On Wed, Jun 18, 2025 at 03:01:26PM +0200, Christian Theune wrote:
On 18. Jun 2025, at 00:28, Dave Chinner david@fromorbit.com wrote:
On Mon, Jun 16, 2025 at 12:09:21PM +0200, Christian Theune wrote:
Can you share the xfs_info of one of these filesystems? I'm curious about the FS geometry.
Sure:
# xfs_info / meta-data=/dev/disk/by-label/root isize=512 agcount=21, agsize=655040 blks = sectsz=512 attr=2, projid32bit=1 = crc=1 finobt=1, sparse=1, rmapbt=0 = reflink=1 bigtime=1 inobtcount=1 nrext64=0 = exchange=0 data = bsize=4096 blocks=13106171, imaxpct=25 = sunit=0 swidth=0 blks naming =version 2 bsize=4096 ascii-ci=0, ftype=1, parent=0 log =internal log bsize=4096 blocks=16384, version=2 = sectsz=512 sunit=0 blks, lazy-count=1 realtime =none extsz=4096 blocks=0, rtextents=0
From the logs, it was /dev/vda1 that was getting hung up, so I'm going to assume the workload is hitting the root partition, not:
# xfs_info /tmp/ meta-data=/dev/vdb1 isize=512 agcount=8, agsize=229376 blks
... this one that has a small log.
IOWs, I don't think the log size is a contributing factor here.
The indication from the logs is that the system is hung up waiting on slow journal writes. e.g. there are processes hung waiting for transaction reservations (i.e. no journal space available). Journal space is backed up on metadata writeback trying to force the journal to stable storage (which is blocked waiting for journal IO completion so it can issue more journal IO) and getting blocked so it can't make progress, either.
I think part of the issue is that journal writes issue device cache flushes and FUA writes, both of which require written data to be on stable storage before returning.

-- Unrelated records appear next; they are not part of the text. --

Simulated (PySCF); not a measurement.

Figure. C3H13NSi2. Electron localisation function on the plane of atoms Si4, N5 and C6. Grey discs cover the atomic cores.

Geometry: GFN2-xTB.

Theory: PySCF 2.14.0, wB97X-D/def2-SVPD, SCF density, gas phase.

All this points to whatever storage is backing these VMs is extremely slow at guaranteeing persistence of data and eventually it can't keep up with the application making changes to the filesystem. When the journal IO latency gets high enough you start to see things backing up and stall warnings appearing.
IOWs, this does not look like a filesystem issue from the information presented, just storage that can't keep up with the rate at which the filesystem can make modifications in memory. When the fs finally starts to throttle on the slow storage, that's when you notice just how slow the storage actually is...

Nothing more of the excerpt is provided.